Paper Airplanes : Boyhood

When it’s of a mind to, indie rock at its indiest can get me all a-glimmer with old-time carnival image. When some raggedy-ass hornswaggling four-piece breaks out the autoharps and starts swinging low, sweet chariot, with the mid-tempo antiquity, all I can think of is Geek Love and boys with flippers instead of arms. It’s the impression that I get, nothing more nothing less, and maybe it’s similar to Mae West going to an Alice Cooper show and understanding it immediately as letter-perfect vaudeville.

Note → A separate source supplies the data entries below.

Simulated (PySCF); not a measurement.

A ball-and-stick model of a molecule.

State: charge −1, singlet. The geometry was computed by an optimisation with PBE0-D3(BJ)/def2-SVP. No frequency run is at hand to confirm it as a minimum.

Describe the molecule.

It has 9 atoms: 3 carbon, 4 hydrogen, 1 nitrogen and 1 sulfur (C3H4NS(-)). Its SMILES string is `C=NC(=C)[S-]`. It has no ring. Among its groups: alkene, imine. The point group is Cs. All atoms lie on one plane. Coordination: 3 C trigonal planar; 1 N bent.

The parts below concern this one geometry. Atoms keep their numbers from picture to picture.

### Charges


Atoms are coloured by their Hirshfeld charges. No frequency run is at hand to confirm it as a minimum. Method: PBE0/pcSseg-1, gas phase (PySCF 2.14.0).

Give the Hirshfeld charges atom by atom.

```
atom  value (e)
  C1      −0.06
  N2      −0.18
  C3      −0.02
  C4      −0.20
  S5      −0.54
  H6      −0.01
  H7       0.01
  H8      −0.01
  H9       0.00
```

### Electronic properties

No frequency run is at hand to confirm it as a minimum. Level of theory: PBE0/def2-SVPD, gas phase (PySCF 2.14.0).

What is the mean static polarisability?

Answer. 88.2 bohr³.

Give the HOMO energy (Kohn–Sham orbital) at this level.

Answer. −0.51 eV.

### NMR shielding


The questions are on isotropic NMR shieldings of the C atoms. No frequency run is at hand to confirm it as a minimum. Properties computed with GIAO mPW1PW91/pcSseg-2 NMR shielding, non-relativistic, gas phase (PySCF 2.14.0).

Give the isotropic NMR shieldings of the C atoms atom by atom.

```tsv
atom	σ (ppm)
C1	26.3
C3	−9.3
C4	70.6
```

I’m not snubbing budget bands for being or sounding quaint; if anything it’s praiseworthy. It’s just that I’ve given up on spotting the difference between cliché and the real thing. It sure seems a lot more like the latter in the case of Paper Airplanes. The band hails from Kansas, where my daddy was born and where the waving wheat smells even sweeter than it does in Oklahoma, where I spent my adolescence. Their album Boyhood totally has a corn-fed vibe that jacks up the aforementioned carny shack visuals—they could be happily knocking away at their accordions and banjos on a flatbed truck that moseys thru the dirty hills or better still opening for a flock of bearded ladies and nobody would be the wiser. Play the title track right on through the first 18 seconds of the next song “Appalachia” if you don’t believe me.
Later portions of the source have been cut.